The judgment of the Court of Justice of the European Union (CJEU) in Supreme Site Services v. Shape (Case C‑186/19) did not only raise the issue of the impact of the immunity of enforcement of international organisations on the definition of civil and commercial matters in the meaning of the Brussels I bis Regulation. The main question asked to the CJEU was that of the jurisdiction to lift cross-border provisional attachments under the Brussels I bis Regulation.
The case was concerned with a dispute relating to the supply of fuel by a group of private companies to the headquarters of NATO in Europe (the Supreme Headquarters Allied Powers Europe, or SHAPE), for the purpose of a mission in Afghanistan. SHAPE is established in Belgium, but it has a regional headquarter in the Netherlands, the Allied Joint Force Command Brunssum (‘JFCB’). In order to guarantee the payment of all the costs related to the supply contracts, JFCB and the private companies signed an escrow agreement, whereby funds were deposited in a bank in Brussels.
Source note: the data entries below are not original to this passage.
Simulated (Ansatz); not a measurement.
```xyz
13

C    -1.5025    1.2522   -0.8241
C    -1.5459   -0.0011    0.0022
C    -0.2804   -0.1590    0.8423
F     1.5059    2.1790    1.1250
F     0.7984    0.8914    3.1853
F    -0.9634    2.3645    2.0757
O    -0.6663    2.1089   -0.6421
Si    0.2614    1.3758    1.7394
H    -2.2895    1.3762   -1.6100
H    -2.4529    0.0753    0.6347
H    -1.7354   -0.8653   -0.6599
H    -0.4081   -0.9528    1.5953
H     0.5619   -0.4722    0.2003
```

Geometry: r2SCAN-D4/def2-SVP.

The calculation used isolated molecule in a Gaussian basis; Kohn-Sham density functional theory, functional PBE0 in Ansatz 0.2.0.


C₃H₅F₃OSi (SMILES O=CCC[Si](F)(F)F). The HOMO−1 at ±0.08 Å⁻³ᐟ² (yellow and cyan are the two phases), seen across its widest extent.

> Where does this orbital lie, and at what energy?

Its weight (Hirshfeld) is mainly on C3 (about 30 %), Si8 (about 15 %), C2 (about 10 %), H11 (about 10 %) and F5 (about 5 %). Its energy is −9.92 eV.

After a dispute arose between the parties, the private companies sued JFCB and SHAPE on the merits in a Dutch court in 2015.
In 2016, the plaintiffs applied ex parte to the same Dutch court for an authorisation to carry out a provisional attachment on the monies held by the bank in Brussels. The application was granted and, two days later, was carried out in Brussels by a Belgian enforcement officer (huissier de justice) on the basis of a certificate issued on the ground of Art 53 of the Brussels I bis Regulation. In other words, the Dutch order was directly enforced under the Brussels I bis Regulation.
Jurisdiction to Issue a Cross-Border Attachment
After SHAPE was notified, it challenged the order before the court of origin. Interestingly enough, it does not seem that JFCB was notified, and that it was a party to the interim proceedings. The debate essentially revolved around the immunities of NATO, but there was also an issue of jurisdiction. On which ground could a Dutch court authorise the attachment of monies in Belgium? When the Dutch court of appeal considered the issue, it referred to Article 35 of the Regulation. Is that because, in the absence of JFCB, it considered that it did not have jurisdiction on the merits? If so, its jurisdiction should have been restricted to Dutch territory (see Recital 33 of the Preamble to the Regulation).
Enforcement in Belgium
In addition to the jurisdictional issue, there was an obstacle for enforcing the Dutch order in Belgium. It had been issued ex parte. It was therefore not a decision in the meaning of Article 2 of the Regulation, and it could not benefit from the enforcement regime of the Regulation.
But after the abolition of exequatur, the enforcement of foreign judgments is only to be challenged ex post for grounds listed in Art 45. Violation of the scope of Art 35 is not one of them. Issuance of protective measures ex parte is not either. Was there a remedy for SHAPE in Belgium? Maybe Adrian Briggs is right when he writes that Art 45 should not be read literally, and that other grounds for opposing enforcement should be admissible.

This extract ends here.